• Paul Krugman on Georgia and Future Financial Crises  After weeks of focusing his comparative energies on economic systems abroad, Krugman turns his critical gaze to the Peach State with the hopes of gleaning some insight into the next financial crisis. Krugman points out that Georgia, which should have weathered the housing bubble like other "Flatland" states that avoided huge housing price jumps, is suffering "severe post-bubble trauma." Krugman concludes that the "moral of this story" is caution against "silver-bullet views" of reform--"the idea that cracking down on just one thing — in particular, breaking up big banks — will solve our problems," he explains. "The case of Georgia shows that bad behavior by many small banks can do as much damage as misbehavior by a few financial giants."
  • Fareed Zakaria on Making It Work With Karzai  At Newsweek, the foreign-policy analyst urges the Obama administration to recognize that though Afghan president Hamid Karzai may be "a vain, mercurial, hypersensitive man" who "presides over a system that is massively corrupt," he is still "the best partner" America has in the region, and relations with him need to become more cordial immediately. "Undermining Karzai won't help," Zakaria writes. "Roll out the red carpet for him."
  • Ross Douthat on Papal Legacies  The New York Times columnist offers a counterintuitive argument for why Pope Benedict XVI, though "bookish and defensive," can boast a record of honorable service to the church that the more widely loved John Paul II lacked. Benedict, né Ratzinger, turned away contributions from priests where John Paul accepted them; he kept abuse investigations alive where they'd otherwise have fallen dormant. "Has Benedict done enough to clean house and show contrition? Alas, no," Douthat writes. "But as unlikely as it seems today, Benedict may yet deserve to be remembered as the better pope."
  • Michael Barone on SCOTUS and Health Care Reform  In an unusually cool-headed column at National Review, Barone contends that the hot-button issue for the upcoming Supreme Court nominee has shifted from Roe v Wade to health care reform. Citing past decisions he claims "raise constitutional questions" about the bill, Barone sees political upside in "pressing harder" on the issue, even if the new justice would not overturn the health care bill: "Such questions may not persuade an Obama nominee to rule that Obamacare is unconstitutional. But they can raise politically damaging issues in a high-visibility forum at a time when Democrats would like to move beyond health care and talk about jobs and financial regulation."

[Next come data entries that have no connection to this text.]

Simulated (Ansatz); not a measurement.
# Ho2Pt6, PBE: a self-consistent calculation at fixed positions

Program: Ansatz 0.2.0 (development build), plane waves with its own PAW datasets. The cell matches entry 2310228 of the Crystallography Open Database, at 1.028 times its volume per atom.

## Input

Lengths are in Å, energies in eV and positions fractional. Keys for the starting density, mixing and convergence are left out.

  • Roy Harris on the Pulitzers and Journalism's Future  The expert on journalism's highest honor speculates in The Washington Post that this year's awards will "give journalists some sense of the way forward, and give readers an idea of what sort of journalism they should expect to see more of." Chronicling the Pulitzers' history of shaping the course of journalism and noting the rise of "nontraditional" media, Harris sees the awards as vital to shaping industry sentiment on new journalism. "The news business needs confirmation that important models of whatever is to become this century's "new journalism"-including models that involve online-based reporting and investigative collaborations-are legitimate, Pulitzer-quality approaches," he concludes.